With nearly a decade of growth in the rearview mirror, and with the effect of rising interest rates, the federal government shutdown, international trade tensions and political uncertainty both at home and abroad overshadowing the economy, what is the outlook for the commercial real estate (CRE) debt markets in 2019?
The consensus is that the outlook for new CRE mortgage loan originations is complicated. There is a deep pool of available capital, but as a result of the rising interest rates and higher property prices, there is a relatively shallow pool of new acquisition and development opportunities that meet underwriting standards. On a national level, the U.S. economy and job market continue to expand at a steady pace, but trade tensions and political turmoil are creating uncertainty generally, which in turn impacts the real estate markets. A growing number of large and mid-sized industry participants are in a "sell" or "hold" mode, believing that the CRE market is in the final stages of the current expansion
On a local level, New Jersey's Gold Coast remains a center of activity for multi-family development, and the industrial warehouse markets along the New Jersey Turnpike and other logistics hubs underlie the thriving industrial sector. New Jersey is the nation's prime location for the rapidly expanding e-commerce logistics sector, and urban areas in and around Jersey City, Newark and, to a lesser extent, Camden are experiencing a surge of commercial and residential development. On the other hand, however, many suburban and ex-urban locales are saddled with a glut of underutilized, obsolete office and retail space. Underinvestment in infrastructure generally restrains development throughout the state. In addition, net outmigration, consistently high taxes and state fiscal difficulties are impeding overall economic growth. In short, there will be new opportunities for investors and lenders, particularly around redevelopment projects, but there is good reason for caution as well.

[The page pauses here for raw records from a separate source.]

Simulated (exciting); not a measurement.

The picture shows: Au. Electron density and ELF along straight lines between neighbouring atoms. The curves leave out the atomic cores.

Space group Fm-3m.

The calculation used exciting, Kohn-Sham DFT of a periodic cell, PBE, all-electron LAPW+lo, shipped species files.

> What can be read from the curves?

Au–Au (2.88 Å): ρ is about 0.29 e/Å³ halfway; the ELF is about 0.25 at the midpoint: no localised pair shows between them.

Another year of stiff competition among lenders for quality deals also raises questions about whether market discipline on lending standards will continue, or whether heightened competition may result in an easing of standards. Depository bank institutions represent, by far, the largest segment of CRE lenders. Banks have generally enjoyed strong earnings in recent years, and are exhibiting a willingness to make larger loans and to meet aggressive competition from non-bank lenders. In addition, some of the rollbacks in Dodd-Frank regulatory restrictions will provide banks with additional capital for CRE lending.
Nevertheless, regulatory pressures are likely to keep lending standards generally conservative over the next year. Increasingly stringent anti-money laundering, flood insurance and other requirements will result in increasingly extensive due diligence for even the highest quality CRE mortgage loan opportunities. At the same time, the CMBS sector is shrinking and the number of CMBS loans maturing in 2019 is low, reflecting the weak loan demand of ten years ago. The low interest rates that spurred so much growth in the CMBS markets are a thing of the past. Life insurance company lenders will remain a steady and conservative source of capital, particularly to the multi-family and Class A office segments of the CRE market, offering longer terms and fixed rates. And while private debt funds have grown rapidly in number in recent years, they account for less than one percent of CRE lenders. They continue to offer higher leverage and expedited closing timetables at premium pricing, and provide capital to properties that fail to meet the underwriting criteria of traditional CRE lenders.
Finally, the scheduled termination of the London Interbank Offered Rate (LIBOR) market at the end of 2021 will likely lead to changes in interest rate pricing structures and options for lenders and borrowers in 2019. The Alternative Reference Rates Committee (ARRC), a group of private market participants convened by the Federal Reserve Board and other financial regulators, is currently planning for the transition from LIBOR to one or more alternative reference rates. The Federal Reserve Bank of New York is now publishing the Secured Overnight Financing Rate (SOFR), which is the ARRC's recommended alternative to LIBOR. The ARRC is also developing recommended "fallback" language for LIBOR-based agreements. The ARRC will encourage market participants to include its fallback provisions in their loan documents to provide contractual mechanisms for (a) replacing LIBOR with an alternative reference rate when LIBOR ceases to exist and (b) adjusting interest rate spreads to properly reflect the differences between LIBOR and the new reference rate. With over $350 trillion dollars' worth of financial derivative contracts, mortgages, bonds and other commercial loans bearing interest at rates based on LIBOR, the transition will impact every aspect of the debt market, including CRE.
During 2019, lenders and borrowers should take stock of their existing and pending LIBOR-based loans and other financial contracts and be aware of ongoing developments in the transition away from LIBOR.